Expedia and Hotels.com agree to provide information for disabled travelers

Tuesday, January 27, 2009

Expedia Inc. has agreed in a California court to add content and search features to its travel services sites Hotels.com and Expedia.com to enable people
with physical disabilities to reserve hotel rooms that can accommodate them with such things as wheelchair access or Braille signage, Expedia says.

Advocates for the rights of disabled consumers hailed the settlement as setting an important precedent that could open up more if not all online travel
services to U.S. adults with physical disabilities.

“Our settlement has the potential to revamp the entire travel industry if competitors of Hotels.com and Expedia realize this is a win-win situation for
both disabled consumers and the travel industry,” says Victoria Ni, a staff attorney at Public Justice, a public interest law firm. She notes that disabled
consumers in the U.S. spend more than $10 billion a year on travel.

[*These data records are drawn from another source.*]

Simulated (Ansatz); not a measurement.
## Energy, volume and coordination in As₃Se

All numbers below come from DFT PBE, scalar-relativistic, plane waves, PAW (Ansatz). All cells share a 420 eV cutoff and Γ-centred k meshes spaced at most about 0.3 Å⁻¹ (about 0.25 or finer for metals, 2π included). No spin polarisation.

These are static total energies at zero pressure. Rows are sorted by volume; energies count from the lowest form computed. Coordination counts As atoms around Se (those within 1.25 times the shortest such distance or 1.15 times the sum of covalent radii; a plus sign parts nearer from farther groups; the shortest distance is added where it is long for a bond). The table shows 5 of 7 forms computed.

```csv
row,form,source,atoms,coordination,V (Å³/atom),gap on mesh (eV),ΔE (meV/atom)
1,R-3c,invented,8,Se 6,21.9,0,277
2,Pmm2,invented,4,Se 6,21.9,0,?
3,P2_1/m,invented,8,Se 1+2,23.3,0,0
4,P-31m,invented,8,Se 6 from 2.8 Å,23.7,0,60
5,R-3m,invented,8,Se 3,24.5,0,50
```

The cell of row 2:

Public Justice and law firm Disability Rights Advocates represented the plaintiffs in Smith v. Hotels.com L.P. in California Superior Court for Alameda
County.

Expedia has launched an ongoing program to make its travel services sites more useful to disabled people, the company says. “Hotels.com and Expedia worked
closely with Disability Rights Advocates to resolve this issue, and we are pleased with the solution we developed,” says Scott Booker, chief hotel expert
and guest advocate, Hotels.com. “Our customer service and technology teams are working carefully to implement changes to our sites which will enable travelers
to search and book properties which meet their accessibility requirements.”

Co-plaintiffs Judith Smith and Bonnie Lewkowicz are members of AXIS Dance Company, a not-for-profit organization of professional dancers, including some
with disabilities. Both Smith and Lewkowicz need wheelchairs when traveling.

“For years, travelers with disabilities have been unable to take advantage of the convenience and low cost options of booking hotel rooms online,” Lewkowicz
says. “Now, for the first time, I will be able to reserve a hotel room online that meets my needs, just like anyone else.”

The California case addressed the need to provide information on travel sites related to accessibility features at travel destinations, but did not cover
the use of technology, such as screen readers that turn text into audio files, that can make web sites themselves more usable by disabled people, Ni says.